If we are choosing between models $M \in \{A, B\}$, we could compute evidence for each of them
$$P(D|M) = \int P(D|\theta, M) P(\theta|M) d\theta$$
and then argue that the model that maximizes it is superior.
I have several complex models that are hard to optimize and I look at a sequence of values $P(D|\theta_t, \alpha, M) \ , \ t \in [0, T)$ for each model $M$ with hyperparameters $\alpha$ over many iterations. Maximum evidence in principle says that I want to have reasonable data posteriors for any choice of $\theta$ for my model $M$, is there some kind of value that states that even for higher values of $t$ for any choice of $\alpha$ if $\theta$ is optimized according to gradient descent, evidence is still okay. Some bastard child of Lyapunov stability and evidence.
I mean, of course I can come up with one myself (like, integral of evidence over time), but that most likely be pretty useless, so I wonder if there is some already established measure of stability of statistical models like this.
To make it clear, I am looking for a value that I am going to estimate empirically, I am not building some sort of theoretical derivation regarding properties of these models.
If you take $\hat{\theta_M} = \max_{\theta_t}P[D|\theta_t,\alpha,M]$ you would just be getting the MLE for $\theta$ under model $M$.
If I followed what you were saying, you were suggesting that you could approximate the evidence by $P[D|\hat{\theta_M},M]$. Supposing that the data did come from model $M$, then the MLE is asymptotically consistent for $\theta^*$, the true parameter value, and would give that model a large amount of weight.
Supposing that you estimated $\hat{\theta_M}$ for a model $M$, with density $f_M(x|\theta)$, which was incorrect, with data distributed according to some other distribution with density g: $D \sim g$.

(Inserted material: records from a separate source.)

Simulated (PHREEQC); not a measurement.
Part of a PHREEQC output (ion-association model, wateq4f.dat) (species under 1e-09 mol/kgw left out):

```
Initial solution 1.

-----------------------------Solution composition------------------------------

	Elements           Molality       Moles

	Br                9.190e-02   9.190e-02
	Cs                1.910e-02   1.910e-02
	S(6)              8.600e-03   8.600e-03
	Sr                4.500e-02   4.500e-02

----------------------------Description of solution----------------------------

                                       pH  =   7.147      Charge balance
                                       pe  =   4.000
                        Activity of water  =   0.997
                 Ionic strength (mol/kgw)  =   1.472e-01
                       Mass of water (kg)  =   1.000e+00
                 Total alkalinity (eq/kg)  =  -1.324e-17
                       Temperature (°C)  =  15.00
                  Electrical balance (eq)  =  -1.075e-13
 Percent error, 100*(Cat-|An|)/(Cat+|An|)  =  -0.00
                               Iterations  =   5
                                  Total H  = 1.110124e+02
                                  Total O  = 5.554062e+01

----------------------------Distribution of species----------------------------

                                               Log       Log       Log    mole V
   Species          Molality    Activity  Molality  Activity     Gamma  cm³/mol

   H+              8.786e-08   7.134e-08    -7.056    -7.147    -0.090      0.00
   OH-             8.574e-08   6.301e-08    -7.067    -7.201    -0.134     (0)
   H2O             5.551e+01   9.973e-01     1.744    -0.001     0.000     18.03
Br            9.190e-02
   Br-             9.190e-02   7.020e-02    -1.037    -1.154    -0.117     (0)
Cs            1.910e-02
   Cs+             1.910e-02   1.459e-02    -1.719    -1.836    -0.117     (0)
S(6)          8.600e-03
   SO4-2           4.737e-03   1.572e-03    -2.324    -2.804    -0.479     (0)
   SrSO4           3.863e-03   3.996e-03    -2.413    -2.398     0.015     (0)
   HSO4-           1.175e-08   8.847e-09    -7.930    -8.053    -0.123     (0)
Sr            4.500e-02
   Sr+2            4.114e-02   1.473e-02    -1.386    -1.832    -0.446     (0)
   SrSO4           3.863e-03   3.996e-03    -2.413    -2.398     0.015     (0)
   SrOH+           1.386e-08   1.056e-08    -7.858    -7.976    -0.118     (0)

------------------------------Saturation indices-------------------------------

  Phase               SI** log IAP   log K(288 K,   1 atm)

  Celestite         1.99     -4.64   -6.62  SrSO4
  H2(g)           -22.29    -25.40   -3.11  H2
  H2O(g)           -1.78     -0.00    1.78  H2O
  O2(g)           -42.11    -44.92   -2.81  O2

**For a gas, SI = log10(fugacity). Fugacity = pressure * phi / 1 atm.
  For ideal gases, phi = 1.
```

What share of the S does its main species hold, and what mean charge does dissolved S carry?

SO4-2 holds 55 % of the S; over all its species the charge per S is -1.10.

In that situation, the model converges to the parameter that minimizes the KL divergence from the true model. That is
\begin{equation} \hat{\theta}_M = \min_{\theta} KL(g||f_M(x|\theta)) = \min_{\theta} E_g[\textrm{log}\frac{f_M(x|\theta)}{g(x)}] = \min_{\theta} E_g[\textrm{log}f_M(x|\theta)] \end{equation}
Asymptotically speaking, because as $n\rightarrow \infty $ $P[||\hat{\theta}_M -\theta^*||\geq ||\hat{\theta}_{MLE} -\theta^*||]\rightarrow 1$ you would expect that for large enough $n$ if $M_1$ is the true model, and you estimate $\hat{\theta}_{M_1}$ and $\hat{\theta}_{M_2}$, then $P[D|\hat{\theta}_{M_1},M_1] > P[D|\hat{\theta}_{M_2},M_2]$ because the KL divergence is only totally minimized when the probability distributions are equal.
Ignoring finite sample stuff, I guess a good question to ask would be if $P[\max_{M}P[D|\hat{\theta}_M,M] = M^*]\overset{P_{M^*}}{\rightarrow}1$. That is, if you'll get the right model with an infinite amount of data.